As I read about the history of the Israel/Palestine conflict, I can’t help but feel sympathetic for the Palestinian view that they were unjustly deprived of their land in the “Nakba”. Nonetheless, the entire history of Israel involved the area being constantly passed between empires, and far enough back you have Jews being killed or forced into exile after the Jewish-Roman wars.
If you start the clock today and ignore all history, Israel’s current territory is legitimate (as is any territory, by default). If you start it in 1948, then they look like occupiers. If you start it in biblical times, Israel starts to look legitimate again. If you insist that time passing doesn’t matter at all, you’re forced into a hopeless task of trying to track the very first cases of early humans unjustly taking land in the area from other early humans.
An unbounded “statute of limitations” for grievances that go back thousands of years seems completely impractical. But very short time limits seem undesirable too. I’m opposed to Russia invading Ukraine and I think it is entirely legitimate for Ukraine to try to reclaim Russian-occupied territory now. But I would not, for example, endorse Germany trying to reclaim Kaliningrad today, even though it was annexed and had its German population expelled and replaced mostly with Russians after WWII.
There are many other historical examples. I think it was unjust that American former slaves were not given reparations in their lifetimes, but am much less enthusiastic about reparations for their descendants today. Here in New Zealand, the indigenous Maori population have legitimate historical grievances, and many Maori tribes have received compensation from the government in recent decades. Nonetheless, I would not support the strongest claims by Maori activists today.
I’m influenced a lot on this matter by a paper by Tyler Cowen called How Far Back Should We Go? Why Restitution Should Be Small. He argues that under any multiple different ethical theories, it is difficult to justify large restitution for wrongs committed in the distant past. It becomes impractical even in theory to identify who alive today is better or worse off, the original victims and beneficiaries have died, and intergenerational restitution claims are on much shakier ground.
In the case of territorial integrity, I think it’s a very good thing that we have a norm against expansionist wars, and pushing back against recent conquests (e.g. in the Russia-Ukraine war) should be part of that. But it would be completely impractical to try to correct all current borders that were the result of historical expansionism, even if we limited ourselves to just the past century or so. Even if you could pull it off, it would mostly end up just disrupting the lives of people quietly living their lives for the sins of their forefathers and probably wouldn’t do much to help anyone.
Bringing it back to Israel/Palestine, where does it leave me?
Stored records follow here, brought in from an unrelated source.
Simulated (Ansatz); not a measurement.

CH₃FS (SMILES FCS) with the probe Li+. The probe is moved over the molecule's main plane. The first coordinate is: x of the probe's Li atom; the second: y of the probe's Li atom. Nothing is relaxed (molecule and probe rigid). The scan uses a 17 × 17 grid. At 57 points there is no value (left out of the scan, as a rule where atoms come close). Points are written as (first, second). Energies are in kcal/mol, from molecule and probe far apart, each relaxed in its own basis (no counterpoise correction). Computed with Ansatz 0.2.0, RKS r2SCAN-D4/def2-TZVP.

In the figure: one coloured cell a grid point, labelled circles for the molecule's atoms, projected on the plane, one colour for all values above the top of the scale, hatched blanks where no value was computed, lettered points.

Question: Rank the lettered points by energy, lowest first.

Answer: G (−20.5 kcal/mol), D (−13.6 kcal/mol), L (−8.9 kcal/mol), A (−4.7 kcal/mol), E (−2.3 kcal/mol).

Well, if I’m to be consistent about being sceptical of long-ago restitution claims, anything along the lines of “Jews were exiled from ancient Israel thousands of years ago, so they deserve it back” has to be a non-starter. Consistently applying a similar standard to other groups would radically upend the world, from the descendants of Ghenghis Khan compensating the descendants of his victims, to Native Americans getting the USA back.
For the “Nakba”, we’re talking about claims that are now 75 years old. That puts it right in the marginal zone, in my view. There is a small but rapidly dwindling number of living victims, and more or less all the perpetrators are dead. But it’s far from a Ghenghis Khan-level distant past.
Finally, there are obviously very many recent grievances in the Israel/Palestine conflict, that this line of thought doesn’t apply for.
Personally I think a 50 year limitation seems fair.
However I do feel the need to push back against the view that the Nakba was a Jewish injustice against Arabs. Arabs started the 1948 war. The Jews wanted a peaceful partition of the land. If they had simply allowed the Jews to live in the homes they had peacefully purchased, they would not have lost their own homes.
If the Ukraine/Russia war were to resolve with Ukraine expanding its territory somewhat, I would be very unsympathetic to the claims that this was a terrible injustice to the Russians.
Can we then put the Holocaust to rest and the stop using nazi as qualifier?
I agree that Germany does not today owe Israel (or the Jewish community more generally) any sort of reparations or apologies for the Holocaust. It's an awful history, but it's history.
Yeah - moving some 98yo geezer who was a piece of shit Nazi during WWII from a nursing home outside of a prison to a nursing home inside of a prison doesn't sound like the best use of the justice system's time and effort. Almost all of the perpetrators are dead.
If you're suggesting that the 98 year old shouldn't be jailed because he isn't going to harm anyone, by that reasoning it would also be wrong to jail an ex-Nazi 10 years after the fall of Berlin. It's not as if someone 10 years after the end of the war is going to run another concentration camp, after all, nor is he going to take over the country in order to get himself allowed to build one.
If punishment is to be a deterrent at all, you have to precommit to punish criminals even when doing so prevents no future crimes. Once you have done so, your precommitment forces you to punish them. And "desire for revenge" is how actual humans precommit.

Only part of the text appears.